Contents in order of relevance:



Introduction

Some examples of works relevant to the immersive arts context – real-time interactive installations and online-digital experiences, VR and XR, immersive audio – in roles of Lead Artist, Creative Developer, and Creative Technology Director.

Since the media of my arts practice are very much based on motion and interaction, several short videos are offered here, alongside high quality still images – when viewing as PDF, videos are shown as URLs in boxes, click or copy-paste to view them.

These works are selected for their relevance to this upcoming work, from a mixture of past client projects and commissions and artistic practice works – while client projects and commissions tend to cover a broader range of themes, works from my own artistic practices explore and develop my themes of natural phenomena and dynamics through physics and graphics, real-time natural interaction and artist-audience dialogues, and creative applications of emerging technologies custom-built in code.



Immersive artwork examples


Particles and fluid dynamics, physics and graphics explorations, interactive installations ~ projects @ epok.tech, Olta, Shelton Fleming, Finastra, Sibos

A progressive series of experiments and projects that explore and develop creative tools to express the dynamic motions of fluids and other physical phenomena of nature – developing tools and concepts core to my creative practice.

Initially I advanced my work on simulation and graphics of particles in emergent natural phenomena, from the previous artwork Tendrils, into a new creative tool *gl-gpgpu*.

I was then commissioned by the new-media interactive arts platform Olta to develop those tools into a new NFT series of interactive artworks – the resulting series of editions, Peer into the Flow, explores flowing forms and dynamic systems of millions of flowing particles, interacting naturally with your look and touch via natural AI head-tracking interaction, published as a series of NFT artworks on Olta and OpenSea to evolve with their on-chain context, and was featured in articles and exhibitions.

Shelton Fleming commissioned me to develop real-time interactive visuals for the Finastra installation at Sibos conference in Beijing – a large-scale real-time 2D fluid simulation of millions of particles, responding to visitors’ natural motions via webcam, letting them reveal text and imagery which gradually dissolve into particles swept away in the flow. This phase made use of my *glsl-optical-flow* tool to infer people’s natural motions, which affect the fluid motion and reveal text and imagery constructed from particles fixed in place, that gradually dissolve back into the flow – I led the visual and motion design and development with explorative prototypes, built comprehensive controls, and created custom animations to fade smoothly between various text and imagery, one receding and dissolving into the background, then the next emerging to replace it.
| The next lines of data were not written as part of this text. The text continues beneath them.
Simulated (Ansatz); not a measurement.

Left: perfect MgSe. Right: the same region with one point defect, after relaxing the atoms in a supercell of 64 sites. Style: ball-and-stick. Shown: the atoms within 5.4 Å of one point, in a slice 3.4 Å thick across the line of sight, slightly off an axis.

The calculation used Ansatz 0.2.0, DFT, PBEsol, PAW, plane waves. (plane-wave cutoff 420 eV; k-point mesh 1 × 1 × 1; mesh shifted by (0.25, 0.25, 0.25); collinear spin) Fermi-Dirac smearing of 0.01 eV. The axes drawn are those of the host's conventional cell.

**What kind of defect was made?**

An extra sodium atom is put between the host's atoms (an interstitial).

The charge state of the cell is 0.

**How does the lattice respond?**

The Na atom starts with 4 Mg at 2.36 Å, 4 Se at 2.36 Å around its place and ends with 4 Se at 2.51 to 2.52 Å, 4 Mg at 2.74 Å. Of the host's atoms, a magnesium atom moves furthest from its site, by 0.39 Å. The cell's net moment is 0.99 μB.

This work progressed further into my gl-mpm physics simulation tool for fluid-dynamics, a key component towards my upcoming interactive digital artwork and installation, Locus. My work on MPM furthers my art practice’s ongoing deep explorations of natural phenomena and dynamics of forms of matter; through R&D, insights, and creative applications, and assisted by generous input and guidance from prominent MPM academic Raymond Yun Fei PhD.

Finally, Olta and ***Arweave*** commissioned me to create an interactive artwork installation, for exhibition at Arweave Day 2025 conference in Berlin – with complete creative freedom, responding to their communal interaction and collaboration themes. This artwork connects people with each other across time through gestures, an emergent collaboration co-creating the artwork – integrating past and new elements into a novel creative interaction and discourse between audiences and artwork. The fluid flows with your motions, your hand is a print made of solid particles; occasionally trails of other handprints appear, shadows left by those before you – if your hand touches theirs before they dissolve, your handprint is traced into the artwork, another shadow for a future person to touch. Together, hands connect across the artwork, as you respond to each others’ gestures in a discourse.